How we can all "win" the Classes vs Shapes war from Holger Knublauch on 2015-01-27 (public-data-shapes-wg@w3.org from January 2015)

From: Holger Knublauch <holger@topquadrant.com>
Date: Tue, 27 Jan 2015 10:51:41 +1000
To: RDF Data Shapes Working Group <public-data-shapes-wg@w3.org>
Message-ID: <54C6E11D.30009@topquadrant.com>
The WG still struggles to find common ground on something that is 
entirely a war about terminology. This should be easy to fix. Let's try 
by coming back to the specific language syntax. I really don't want to 
talk about philosophical differences now.

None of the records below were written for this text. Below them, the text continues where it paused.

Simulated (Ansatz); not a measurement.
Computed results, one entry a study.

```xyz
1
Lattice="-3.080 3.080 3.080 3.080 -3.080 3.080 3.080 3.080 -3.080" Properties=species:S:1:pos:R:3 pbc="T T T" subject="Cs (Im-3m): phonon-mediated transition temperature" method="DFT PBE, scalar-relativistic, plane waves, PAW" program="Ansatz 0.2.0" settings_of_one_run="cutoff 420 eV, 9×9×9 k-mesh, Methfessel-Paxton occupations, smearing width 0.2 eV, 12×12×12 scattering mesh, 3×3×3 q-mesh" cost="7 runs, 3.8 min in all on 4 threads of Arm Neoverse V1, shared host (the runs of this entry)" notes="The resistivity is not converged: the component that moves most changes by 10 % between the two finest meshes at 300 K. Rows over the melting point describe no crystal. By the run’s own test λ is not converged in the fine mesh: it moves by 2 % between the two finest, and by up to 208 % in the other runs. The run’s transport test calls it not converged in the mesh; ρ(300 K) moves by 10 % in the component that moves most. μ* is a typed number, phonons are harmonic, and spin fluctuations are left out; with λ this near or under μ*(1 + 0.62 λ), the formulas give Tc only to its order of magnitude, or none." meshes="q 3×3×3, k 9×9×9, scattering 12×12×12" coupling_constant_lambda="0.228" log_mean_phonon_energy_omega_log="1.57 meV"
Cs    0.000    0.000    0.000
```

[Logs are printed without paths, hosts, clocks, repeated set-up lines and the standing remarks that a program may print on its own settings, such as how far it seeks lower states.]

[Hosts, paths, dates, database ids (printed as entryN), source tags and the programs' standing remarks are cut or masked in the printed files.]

There is a fairly obvious mapping between the proposed terms

Shape = Class := Collection of nodes with shared characteristics
ShEx people may prefer ldom:Shape, but the syntax could also use rdfs:Class

Proposals to associate nodes with a shape are either
ldom:instanceShape or rdf:type

Proposals to define reuse/inheritance of shapes are either
ldom:classShape or rdfs:subClassOf

I looked at the LDOM engine, and it could theoretically support all 
options. This would require to duplicate every piece of logic that 
currently uses rdf:type to also use ldom:instanceShape, and every piece 
of logic based on rdfs:subClassOf to also walk up the ldom:classShape 
hierarchy. Then this duplication propagates into every SPARQL query. A 
completely unnecessary nightmare only because of different wording.

It's technically 100% the same thing.

Every function or feature that takes a shape as a parameter can also 
take an rdfs:Class. Nothing is lost by using rdfs:Class directly, 
especially because it already has inheritance solved.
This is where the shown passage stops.